Meet Greystones woodworker Two Wooden Horses, whose work is inspired by music


By Lauren Heskin
26th Aug 2019
Meet Greystones woodworker Two Wooden Horses, whose work is inspired by music

From his Co Wicklow workshop, Two Wooden Horses woodworker Terry Cullen shares his eclectic inspirations and musical influences.


Prior to his nomination in the 2018 Design Awards, we caught up with musician and woodworker Terry Cullen of Two Wooden Horses in his Greystones workshop, where he creates beautiful timber boards and furniture that works with the grain.
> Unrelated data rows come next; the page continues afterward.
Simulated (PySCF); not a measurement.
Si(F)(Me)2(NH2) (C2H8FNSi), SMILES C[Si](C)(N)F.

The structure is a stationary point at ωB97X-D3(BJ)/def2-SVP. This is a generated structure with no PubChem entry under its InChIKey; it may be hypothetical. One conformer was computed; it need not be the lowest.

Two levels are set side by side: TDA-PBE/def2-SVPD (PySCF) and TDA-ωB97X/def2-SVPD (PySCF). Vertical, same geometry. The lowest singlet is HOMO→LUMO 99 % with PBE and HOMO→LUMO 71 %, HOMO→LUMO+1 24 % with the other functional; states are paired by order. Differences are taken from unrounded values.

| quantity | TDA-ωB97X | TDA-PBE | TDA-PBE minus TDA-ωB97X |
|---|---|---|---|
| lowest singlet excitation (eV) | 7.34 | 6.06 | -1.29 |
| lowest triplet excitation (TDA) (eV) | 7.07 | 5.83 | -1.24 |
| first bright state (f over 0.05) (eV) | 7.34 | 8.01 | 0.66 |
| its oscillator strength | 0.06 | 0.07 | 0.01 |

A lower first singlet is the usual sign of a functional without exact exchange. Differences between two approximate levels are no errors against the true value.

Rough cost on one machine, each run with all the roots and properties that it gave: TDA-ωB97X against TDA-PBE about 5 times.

Related: Celebrate Irish design and craft at the Image Interiors & Living Design Awards 2019

I’ve always been working with my hands – breaking horses, playing music.  I was a drummer for 12-odd years, playing in bands and working as a session drummer before I had enough and started working with my uncle, fitting out pubs and on building sites.

It wasn’t until I met wife [photographer Joanne Murphy] that I started making pieces, mostly because I was broke and couldn’t afford a birthday present. The first thing I made for Jo was a reclaimed wooden table, but I didn’t measure it so when I shut the jeep boot on it, it cracked the front windscreen. I drove up from Waterford with the table and a smashed screen, but she loved it. Then, she needed boards for her food shoots so I started making boards and it progressed from there.

A lot of people don’t like the rugged part of the timber, the barky bits and cracked areas, but I love the figurative stuff. I also love old pitch pine, from old farmhouses or churches, I’ll travel the country for that. And then I have a friend, Neil Willis, who runs a sawmill in Kilruddery and he’ll call to say all that stuff I like is in and I’ll go and load up. I won’t really know what I’m going to do with it at the time, I still have stacks of pieces that I really like but just haven’t figured out where it works yet.

Music is still an important part of my work and I’m heavily influenced by record sleeves. If you look at an album sleeve, you know how it’s going to sound, and that’s what I want, for my work to be distinctive. That’s why I like the letter stamps, they’re always imperfect and tactile, and they wear away with the wood grain. Sometimes I stamp lyrics I’m listening to into a board, just because I like it. Not everyone will buy a chopping board with Black Sabbath or The Smiths lyrics on it, but then they eventually find a good home.

I love the colours in a piece of wood, the contrast of the heartwood with the sapwood. Because of that, I started making my own food-safe waxes from local beeswax, mineral oil and essential oils. The other chemical stuff tends to harden the timber and can affect the colour quite a bit.

I’ve been making some furniture too, and again it started out of necessity for the house. I made stools out of two gnarly tree stumps that the kids always enjoyed sitting on, and a chestnut and holly bench. I had this beautiful piece of holly with a live edge for ages before I finally found the right spot for it. I like to work that way, so hopefully, no one will ask me for 80 of the same thing because there’s no way I could do that!

I’m currently working on a wood screen-printing project with a friend, graphic designer and illustrator Gavin Beattie of Tiny Little Horse. We actually know each other from way back when he was doing gig posters and then we met up again and began joking around that we’d work together and call it “One Horse Town” or something. We have the same taste in music and would sit around listening to Fugazi and coming up with these hare-brained ideas that are now coming to fruition, like a birch lamp with a screen-printed plywood shade. He’s such a talented designer and it’s great to have someone to collaborate with, so much of what I do is on my own. I’m looking forward to getting stuck into that for 2018.